What performance can I expect from std::fill_n(ptr, n, 0) relative to memset?

2.3k views Asked by At

For an iterator ptr which is a pointer, std::fill_n(ptr, n, 0) should do the same thing as memset(ptr, 0, n * sizeof(*ptr)) (but see @KeithThompson's comment on this answer).

For a C++ compiler in C++11/C++14/C++17 mode, under which conditions can I expect these to be compiled to the same code? And when/if they don't compile to the same code, is there a significant performance difference with -O0? -O3?

Note: Of course some/most of the answer might be compiler-specific. I'm only interested in one or two specific compilers, but please write about the compiler(s) for which you know the answer.

2

There are 2 answers

0
lcs On

The answer depends on your implementation of the standard library.

MSVC for example has several implementations of std::fill_n based on the types of what you're trying to fill.

Calling std::fill_n with a char* or signed char* or unsigned char* and it will directly call memset to fill the array.

inline char *_Fill_n(char *_Dest, size_t _Count, char _Val)
{   // copy char _Val _Count times through [_Dest, ...)
_CSTD memset(_Dest, _Val, _Count);
return (_Dest + _Count);
}

If you call with another type, it will fill in a loop:

template<class _OutIt,
class _Diff,
class _Ty> inline
_OutIt _Fill_n(_OutIt _Dest, _Diff _Count, const _Ty& _Val)
{   // copy _Val _Count times through [_Dest, ...)
for (; 0 < _Count; --_Count, (void)++_Dest)
    *_Dest = _Val;
return (_Dest);
}

The best way to determine the overhead on your particular compiler and standard library implementation would be to profile the code with both calls.

1
Richard Hodges On

For all all scenarios where memset is appropriate (i.e. all your objects are PODs) you will most likely find that the two statements are equivalent when any level of optimisation is enabled.

For scenarios where memset is not appropriate, comparison is moot because the use of memset would result in an incorrect program.
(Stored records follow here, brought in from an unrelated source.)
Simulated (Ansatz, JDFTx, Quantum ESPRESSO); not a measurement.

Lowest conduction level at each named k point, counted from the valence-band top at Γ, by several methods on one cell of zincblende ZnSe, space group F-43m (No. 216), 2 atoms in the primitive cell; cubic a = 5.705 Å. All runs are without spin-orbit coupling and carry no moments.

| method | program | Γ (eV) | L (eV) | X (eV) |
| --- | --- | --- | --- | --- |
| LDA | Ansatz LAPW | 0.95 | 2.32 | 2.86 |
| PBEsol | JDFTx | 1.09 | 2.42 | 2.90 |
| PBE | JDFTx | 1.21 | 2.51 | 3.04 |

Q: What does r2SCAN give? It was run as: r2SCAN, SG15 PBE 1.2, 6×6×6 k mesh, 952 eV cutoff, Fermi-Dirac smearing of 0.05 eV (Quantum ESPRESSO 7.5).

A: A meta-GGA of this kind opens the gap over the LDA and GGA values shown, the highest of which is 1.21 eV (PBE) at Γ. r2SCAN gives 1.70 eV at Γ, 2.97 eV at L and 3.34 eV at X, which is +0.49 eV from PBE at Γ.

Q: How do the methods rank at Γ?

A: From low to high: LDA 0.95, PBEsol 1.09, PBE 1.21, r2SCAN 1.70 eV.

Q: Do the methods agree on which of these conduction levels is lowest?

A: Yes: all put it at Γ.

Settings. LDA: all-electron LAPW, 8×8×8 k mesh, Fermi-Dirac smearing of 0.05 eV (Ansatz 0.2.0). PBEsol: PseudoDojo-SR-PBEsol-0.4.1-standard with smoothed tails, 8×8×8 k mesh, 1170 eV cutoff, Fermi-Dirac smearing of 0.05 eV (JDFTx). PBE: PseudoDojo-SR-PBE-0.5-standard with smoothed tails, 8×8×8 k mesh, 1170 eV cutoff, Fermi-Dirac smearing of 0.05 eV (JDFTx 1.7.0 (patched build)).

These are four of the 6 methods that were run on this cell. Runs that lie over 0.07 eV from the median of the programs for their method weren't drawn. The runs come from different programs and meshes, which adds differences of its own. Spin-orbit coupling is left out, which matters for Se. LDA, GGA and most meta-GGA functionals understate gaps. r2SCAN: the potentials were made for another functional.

You can easily check for yourself using tools such as godbolt (and many others):

for example, on gcc6.2 these two functions generate literally identical code with optimisation level -O3:

#include <algorithm>
#include <cstring>

__attribute__((noinline))
  void test1(int (&x) [100])
{
  std::fill_n(&x[0], 100, 0);
}

__attribute__((noinline))
  void test2(int (&x) [100])
{
  std::memset(&x[0], 0, 100 * sizeof(int));
}

int main()
{
  int x[100];
  test1(x);
  test2(x);
}

https://godbolt.org/g/JIwI5l